Child support is intended to assist the custodial parent in paying for all child related expenses, including food, shelter, clothes, and activities.
Child Support is paid for all children under 18. It may be extended until age 23 so long as the child is a full time student. Child support is intended to assist the custodial parent in paying for all child related expenses, including food, shelter, clothes, and activities. In some instances a parent may also choose or be ordered to pay additional support so that the child might participate in extracurricular activities. In most circumstances child support is paid by wage assignment through the Massachusetts Department of Revenue (DOR). The DOR then tracks the payments, monitors arrears, and in some cases enforces payment by seizure of tax refunds or other means. Child support is not tax deductible by the party paying the support, and need not be declared as income by the party receiving the support.
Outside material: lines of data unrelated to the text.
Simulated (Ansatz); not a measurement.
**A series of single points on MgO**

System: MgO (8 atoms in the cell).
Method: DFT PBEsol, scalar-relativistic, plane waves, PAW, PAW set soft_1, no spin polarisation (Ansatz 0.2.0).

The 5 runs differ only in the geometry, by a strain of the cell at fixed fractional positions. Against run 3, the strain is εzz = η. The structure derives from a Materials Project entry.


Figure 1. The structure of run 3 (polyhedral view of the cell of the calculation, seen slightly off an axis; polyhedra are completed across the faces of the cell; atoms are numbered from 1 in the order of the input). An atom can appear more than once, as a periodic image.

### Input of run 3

How Much Should I Expect To Pay
The calculation of child support is generally governed by the Child Support Guidelines. These guidelines were enacted in 1987, and are revised by the Court every few years. They are intended to provide consistency and predictability in support payments. The guidelines govern all cases with a combined gross family income of less than $250,000. Child support for families with combined earnings in excess of $250,000 are handled on a case by case basis.
Among the factors considered in calculating support are: the parents’ incomes; health insurance expenses; and day care costs. Judges are generally required to order support consistent with the guidelines.
Child support is generally based upon total income from both base salary and from bonus or overtime. It can also sometimes include income earned from a second job. Income may also be imputed to a party where the court concludes that the party is capable of working but is intentionally unemployed or underemployed.
The base guidelines are intended to apply where the children have a primary residence with one parent, and spend approximately 1/3 of their time with the other parent. The guideline amount may be adjusted upwards or downwards when the children’s parental time deviates substantially from this norm.